Child killer to be questioned over unsolved murders

Gardaí are seeking to question convicted child killer Robert Howard about a series of unsolved murders of women, it emerged today.

Child killer to be questioned over unsolved murders

Gardaí are seeking to question convicted child killer Robert Howard about a series of unsolved murders of women, it emerged today.

Files on the cases were reopened following the conclusion of court proceedings in Britain and the North.

Detectives have requested permission to ask 61-year-old Howard, who is originally from Wolf Hill, Co Laois, about his movements in the 1980s and 1990s, when he travelled extensively throughout Ireland staying at more than a dozen addresses.

Howard is currently serving a life sentence for the murder of 14-year-old south London schoolgirl Hannah Williams, whose body he dumped at a disused cement works in Northfleet, Kent.

He was cleared of murdering 15-year-old Arlene Arkinson following a trial at Belfast Crown Court earlier this year, but her family said the jury in the case should have been told of Howard’s past before reaching their verdict.

At the height of the investigation into the disappearance of the schoolgirl in County Tyrone in 1994, police on both sides of the border had at least two meetings to discuss Howard’s possible involvement in a string of unsolved cases in the Republic involving women.

The Royal Ulster Constabulary officers who attended the meetings were Detective Chief Superintendent Eric Anderson, who would later lead the police probe into the 1998 Omagh bomb, and Detective Chief Superintendent Brian McVicar.

Gardaí was represented by two officers who were later forced to leave the force because of a corruption scandal in County Donegal.

Superintendent Kevin Lennon was dismissed from the Gardaí in October 2004 after a damning report by the Morris Tribunal into hoax weapons finds.

Chief Superintendent Denis Fitzpatrick quit after criticism by the tribunal of his failure to properly investigate the allegations against his officers.

At meetings on both sides of the border the officers exchanged notes on Howard but gardaí were particularly interested in similarities with cases in the Republic.

Gardaí kept a close watch on developments in the Arkinson case, meeting detectives from Northern Ireland in Dublin in March 2002.

Howard has been preying on young girls for five decades – drifting from community to community offering his services as a tradesman.

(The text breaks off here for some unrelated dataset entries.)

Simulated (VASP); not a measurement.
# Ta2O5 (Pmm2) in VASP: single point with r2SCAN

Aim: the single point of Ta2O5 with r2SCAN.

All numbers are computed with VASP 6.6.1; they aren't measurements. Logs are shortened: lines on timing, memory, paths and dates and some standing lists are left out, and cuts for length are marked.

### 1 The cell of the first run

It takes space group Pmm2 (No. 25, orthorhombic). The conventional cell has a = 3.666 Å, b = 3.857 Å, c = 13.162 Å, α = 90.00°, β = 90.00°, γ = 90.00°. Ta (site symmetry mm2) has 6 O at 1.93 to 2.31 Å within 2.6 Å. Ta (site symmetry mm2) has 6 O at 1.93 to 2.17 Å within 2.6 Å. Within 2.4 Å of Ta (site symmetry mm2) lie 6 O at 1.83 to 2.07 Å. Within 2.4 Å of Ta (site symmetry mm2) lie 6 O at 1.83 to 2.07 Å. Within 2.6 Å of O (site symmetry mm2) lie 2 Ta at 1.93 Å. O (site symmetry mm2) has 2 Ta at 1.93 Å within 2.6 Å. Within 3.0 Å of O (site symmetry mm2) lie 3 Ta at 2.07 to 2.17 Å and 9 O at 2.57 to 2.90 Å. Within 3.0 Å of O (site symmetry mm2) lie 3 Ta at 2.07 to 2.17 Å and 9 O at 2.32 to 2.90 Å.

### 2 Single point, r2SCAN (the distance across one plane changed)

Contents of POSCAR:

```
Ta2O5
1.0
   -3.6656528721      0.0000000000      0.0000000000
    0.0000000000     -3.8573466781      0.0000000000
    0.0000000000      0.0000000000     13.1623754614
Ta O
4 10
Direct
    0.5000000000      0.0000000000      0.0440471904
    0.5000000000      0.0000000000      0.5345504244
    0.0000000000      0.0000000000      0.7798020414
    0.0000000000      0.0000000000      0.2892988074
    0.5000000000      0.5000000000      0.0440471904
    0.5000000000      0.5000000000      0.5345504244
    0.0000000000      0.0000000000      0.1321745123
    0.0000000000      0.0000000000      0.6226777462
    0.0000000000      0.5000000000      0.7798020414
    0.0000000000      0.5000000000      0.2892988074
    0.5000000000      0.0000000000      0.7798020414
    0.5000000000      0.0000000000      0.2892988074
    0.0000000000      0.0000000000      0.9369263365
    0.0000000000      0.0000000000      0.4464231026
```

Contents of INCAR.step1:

His first sex attack was in London in 1964 when he carried out a vile sex act on a six-year-old girl during a burglary. He was also convicted of attempted rape and aggravated burglary in Durham.

In 1974 he received a 10-year sentence for rape in Cork.

He was released after seven years in Mountjoy Prison in Dublin.

But as there was no sex offenders register to catalogue crimes from the 1970s, he was free to drift into communities and ingratiate himself with locals unaware of his past.

Detectives in the Republic have traced him to at least three addresses in Dublin and also in counties Wexford and Monaghan.

North of the border, he is believed to have lived in Newry, Co Down, Castlederg and Cookstown, Co Tyrone, where he was under 24-hour surveillance.

While living in Castlederg in 1994, Howard was accused of raping a 16-year-old girl. He insisted the sex was consensual and was given bail.

Around August 1994, while he was on bail, Arlene Arkinson disappeared and he was questioned by the RUC.

Much to the concern of detectives, Howard was convicted of a lesser charge in the case against him over the 16-year-old.

He received a three-year sentence, suspended for five years, for having unlawful sex with a girl under the age of 17.

The RUC tracked Howard as he left Castlederg for a new address in Cookstown.

They placed him under 24-hour surveillance, with a wiretap on his phone.

In 1995 Howard left for Scotland, where he managed to secure a council home in Drumchapel, near Glasgow.

However he was hounded out of the estate after his past was exposed by a newspaper, moving to a hostel in Bishopbriggs near East Dunbartonshire before moving to London and eventually Northfleet in Kent where he went on to murder 14-year-old Hannah Williams in 2001.

Detectives charged Howard with murdering Arlene Arkinson in May 2002 but just over three years later a jury found him not guilty.